Saturday, May 29, 2010

In the dark

Growing up, I was afraid of the dark. I hated going into a room that was coated in blackness and especially falling asleep in a lightless bedroom. Things looked so much scarier shrouded in shadows. A pile of clothes transforms into a dripping monster. A teddy bear looks like a gross alien. Without light, everything is


fuzzy...


obscured...


deformed...


abnormal....


not true to form...


When my imagination got too much for me to take, I would jet to turn on a lamp, a nightlight, the ceiling light,  or in moments of deep terror, all three. Visibility would flood in and I would be calm again. I would climb back into bed and sleep soundly, assured that no scary threats could hide in the light. 


How do you flip on the light switch in a relationship that grew in the dark?


Two of my friends are in secret relationships, romances that are, for the time being, kept hidden. Their reasons for it are valid: 


Age differences. 


Outside parties being attracted to one partner. 


Wanting the connection to be kept out of the mouths of others. 


But the secrecy is spilling doubt and misgivings into their hearts. One friend expressed, 
"I don't feel like he cares for me."

Another believes that his girlfriend loves him. But, 
"Not the way I need to be loved."
I wonder if the dark is smearing what's true and what's actual into something altogether different. Maybe once the romances are brought into brightness, the curves will turn into angles, the basins will morph into crescendos and what's in limbo will land on earth. 

Lessons

At least once a week, I wander into my coworker Rebecca's office for a teaching session. Over the years, we've grown from coworkers to friendly colleagues to true blue friends. But I'm beginning to believe that God's placed her in my life for an additional purpose: a life coach. Maybe it's because I mirror herself at my age. Or because I'm admittedly tender in a lot of the ways of the world. Whatever it is, I've scribbled dozens of pages of mental notes from her tales of life experience. 

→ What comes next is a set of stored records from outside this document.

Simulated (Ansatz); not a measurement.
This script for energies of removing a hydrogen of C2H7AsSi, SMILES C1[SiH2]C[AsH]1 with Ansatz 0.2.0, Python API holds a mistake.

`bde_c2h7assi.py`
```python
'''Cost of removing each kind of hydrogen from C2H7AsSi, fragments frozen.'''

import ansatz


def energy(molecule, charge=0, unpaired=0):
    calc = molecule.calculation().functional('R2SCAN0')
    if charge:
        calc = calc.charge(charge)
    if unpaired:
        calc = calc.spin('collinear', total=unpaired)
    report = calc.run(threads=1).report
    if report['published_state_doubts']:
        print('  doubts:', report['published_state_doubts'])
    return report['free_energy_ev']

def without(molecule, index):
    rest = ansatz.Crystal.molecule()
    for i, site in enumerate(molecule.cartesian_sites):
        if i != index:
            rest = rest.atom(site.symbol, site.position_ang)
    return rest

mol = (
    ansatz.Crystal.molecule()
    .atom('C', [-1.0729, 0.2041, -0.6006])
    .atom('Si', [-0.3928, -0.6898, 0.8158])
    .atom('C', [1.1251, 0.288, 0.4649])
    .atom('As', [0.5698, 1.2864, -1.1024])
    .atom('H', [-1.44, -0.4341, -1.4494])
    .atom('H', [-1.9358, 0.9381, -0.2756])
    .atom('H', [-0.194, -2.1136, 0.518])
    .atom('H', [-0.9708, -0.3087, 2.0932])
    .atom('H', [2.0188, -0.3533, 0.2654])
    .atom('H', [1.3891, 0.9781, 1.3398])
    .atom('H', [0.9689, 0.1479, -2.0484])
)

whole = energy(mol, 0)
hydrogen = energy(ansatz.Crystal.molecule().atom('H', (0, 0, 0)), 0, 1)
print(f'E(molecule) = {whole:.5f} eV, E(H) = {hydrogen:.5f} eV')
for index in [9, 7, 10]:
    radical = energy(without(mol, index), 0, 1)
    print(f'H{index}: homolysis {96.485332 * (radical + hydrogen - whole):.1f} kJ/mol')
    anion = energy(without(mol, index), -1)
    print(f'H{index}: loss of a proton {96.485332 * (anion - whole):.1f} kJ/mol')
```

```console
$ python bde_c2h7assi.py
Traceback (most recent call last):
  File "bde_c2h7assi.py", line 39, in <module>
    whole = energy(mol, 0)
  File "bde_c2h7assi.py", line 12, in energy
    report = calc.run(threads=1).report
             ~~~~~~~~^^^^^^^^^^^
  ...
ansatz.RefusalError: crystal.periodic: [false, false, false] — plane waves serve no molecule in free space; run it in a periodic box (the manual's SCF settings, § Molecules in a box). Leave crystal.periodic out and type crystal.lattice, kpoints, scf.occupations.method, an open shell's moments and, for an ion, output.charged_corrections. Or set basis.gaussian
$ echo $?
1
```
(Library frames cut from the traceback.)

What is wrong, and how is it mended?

Lesson #290: A man who cooks is a man you hook. 
For the past couple of months, a temp has been working in our department. James is extremely congenial with a warm smile. It is hard not to notice him: his 6-foot frame towered over most of us and his rich baritone made eardrums tingle. Recently, he nailed a permanent position at another organization. As a farewell present to us, he made an incredible batch of deep dish bread pudding. The cinnamon and raisins and vanilla swam beautifully together and before I knew it, I had swallowed the last bit on my plate. As I stood to go to my desk, I saw Rebecca wiggling her fingers, motioning for me to come into her office.  She lowered her voice and said, 

"And he cooks....!"

James had been another one of Rebecca's dating recommendations that I passed on.  I laughed and headed back to my desk but not before she wagged her finger at me, silently instructing me to take notice. 

Lesson #367: If it looks too good to be true, it probably is. 
Rebecca pulled out this story to teach about not letting bliss blind you. At a different place of employment, she was in a relationship with a fellow coworker. Ty was a dream come true. Besides being handsome, he was kind, taking extra steps to get presents and necessities for her young son.  
They did spend time together in the workplace but used discretion to throw coworkers and supervisors alike off their scent. They spoke via phone after hours, conversing and joking about everything under the sun. Ty was 
attentive and most important to Rebecca, he never pressured or asked her about sex.

But that's what made her alarms go off. 
(The first lesson Rebecca taught me was "Christian or not, if a man doesn't ask, mention or try, something's up."

As time went on, she noticed fragments of concern. Phone calls at certain times. Sudden departures. A woman answering his phone. Finally, she prayed and asked God to show her if this man was His man for her. Shortly after, she got a phone call from a friend. Her friend was sitting in a beauty salon and overheard a conversation between a customer and a stylist. The customer had just moved from South Carolina to be closer to her fiance. As the conversation went on, her friend realized that this woman's fiance was Ty. 

So Rebecca got up early the next morning. She took sweet time primping for the day. Dousing herself in more perfume than usual. Brushing on one more coat of mascara. Styling her hair just so. That day when Ty came into her office, her beautifully painted face told him to leave her life. Rebecca recounted everything her friend told her and with each sentence, Ty's face grew more and more stricken in disbelief. He asked her, 

"How did you find out?"
Her response?

"Does it matter?"
It didn't. Ty went back to his fiance and Rebecca went back to her life with one more coin of experience in her treasury. 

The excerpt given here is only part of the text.